Commentary on the Gospel of
Why do you notice the splinter in your brother’s eye,
but do not perceive the wooden beam in your own?
How quick we are to judge! How fast we are to note the failings of those around us. It’s a way of life that can be a constant scrutiny of others, checking out the behavior, clothes, parenting skills and education of those with whom we come in contact. For some of us, we are distracted in Church where we evaluate the dress, children or even the piety of those around us, grateful that we are above it all.
Somehow we don’t really believe Jesus’s continuing admonishments that we should not judge others. “Well, he didn’t mean me,” we assure ourselves.
Today’s gospel is a direct message to us from Jesus. Stop looking for the faults of others and focus on our own distracted and sometimes ungenerous hearts. Our need to compare ourselves to others may come out of our own insecurity. If we let ourselves evaluate and judge someone else, maybe for just a minute, we feel a little better about the flaws we keep so carefully hidden.
When Pope Francis preached on this gospel he echoed Jesus’ use of the word hypocrite,” saying to us, “Those who live judging their neighbor, speaking ill of their neighbor, are hypocrites because they lack the strength and the courage to look to their own shortcomings.”
The pope then encouraged us to make “a gesture of conversion” by stopping gossip. “There is no such thing as innocent gossip,” he said. Instead he suggested that if there is someone we have the urge to talk about, “Go and pray for him! Go and do penance for her! And then, if it is necessary, speak to that person who may be able to seek remedy for the problem. But don’t tell everyone!”

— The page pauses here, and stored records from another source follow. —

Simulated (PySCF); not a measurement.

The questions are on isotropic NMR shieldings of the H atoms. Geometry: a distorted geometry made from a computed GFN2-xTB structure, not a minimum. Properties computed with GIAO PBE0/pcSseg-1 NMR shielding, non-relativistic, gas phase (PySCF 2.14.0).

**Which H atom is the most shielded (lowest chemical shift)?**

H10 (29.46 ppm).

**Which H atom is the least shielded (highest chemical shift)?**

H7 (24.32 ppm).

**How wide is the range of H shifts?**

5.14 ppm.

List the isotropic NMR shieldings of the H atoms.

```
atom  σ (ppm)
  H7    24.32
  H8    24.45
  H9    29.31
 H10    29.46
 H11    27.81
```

It is not a heavy theological message today – it is a simple teaching for our lives. If we want to be a real follower of Jesus, we must stop judging and gossiping. But how do we break these lifelong habits? How can we end these ways of thinking that are celebrated in western culture in reality tv and tabloid journalism? With prayer.
We will feel less insecure and feel less need to look around at the ways others live, if we really feel deeply in our hearts how much we are loved by God. Letting God’s love, a love that transcends the very flaws we want to hide, will heal the need in our lives to look so harshly on others. We can allow God’s endless love to wash over us until we really feel how much God delights in us.
Loving God, let me open my heart to your love. I beg you for the grace to set my heart on fire with an awareness of how much you love me. Then, give me the grace today to release me from my habits of looking on others with such scorn and help me to see how much you love them as much as you love me.